Lifestyle & Belief

Olympics fans told not to tweet, text during events


LONDON, ENGLAND - JUNE 27: A giant set of Olympic rings are displayed from Tower Bridge on June 27, 2012 in London, England. The rings weigh over three tonnes and measure over 25 metres wide by 11.5 metres tall; they will be illuminated in a light-show every evening during the Games. (Photo by Oli Scarff/Getty Images)


Oli Scarff

London Olympics fans were told by Games bosses to avoid non-urgent texting and tweeting because an overloaded network was affecting TV coverage.

Broadcasters complained that they were unable to determine the distance between cyclists during Saturday's road races because GPS and communications systems had failed, according to CNN.

Commentator Chris Boardman resorted to using his own watch to estimate timing in the race, said The Guardian.

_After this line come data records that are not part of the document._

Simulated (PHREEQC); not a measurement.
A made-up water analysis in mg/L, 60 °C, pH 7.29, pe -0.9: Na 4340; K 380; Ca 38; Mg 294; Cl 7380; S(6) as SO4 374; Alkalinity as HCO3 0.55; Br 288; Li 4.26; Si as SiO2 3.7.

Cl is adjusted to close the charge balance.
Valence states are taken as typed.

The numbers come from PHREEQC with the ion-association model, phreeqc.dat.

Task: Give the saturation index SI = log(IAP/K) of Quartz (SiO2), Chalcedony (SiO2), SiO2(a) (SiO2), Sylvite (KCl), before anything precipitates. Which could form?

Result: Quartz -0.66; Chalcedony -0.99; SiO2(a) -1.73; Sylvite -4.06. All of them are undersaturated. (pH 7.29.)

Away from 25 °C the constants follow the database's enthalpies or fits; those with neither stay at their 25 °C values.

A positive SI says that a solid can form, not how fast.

 International Olympic Committee spokesman Mark Adams said it was a network issue, caused by hundreds of thousands of fans lining the streets of London to cheer their team on, sending messages, reported Reuters. He urged people to limit and spread out their use of Twitter and text messages.

More from GlobalPost: 2012 London Olympics coverage

"Of course, if you want to send something, we are not going to say 'don't, you can't do it', and we would certainly never prevent people," Adams told Reuters. "It's just, if it's not an urgent, urgent one, please kind of take it easy. We don't want people to stop engaging in social media but we are asking to see if people can send by other means."

CNN also said the IOC reported that the issue was resolved by the time the women's cycling road race started Sunday and did not affect the outcome of the race Saturday.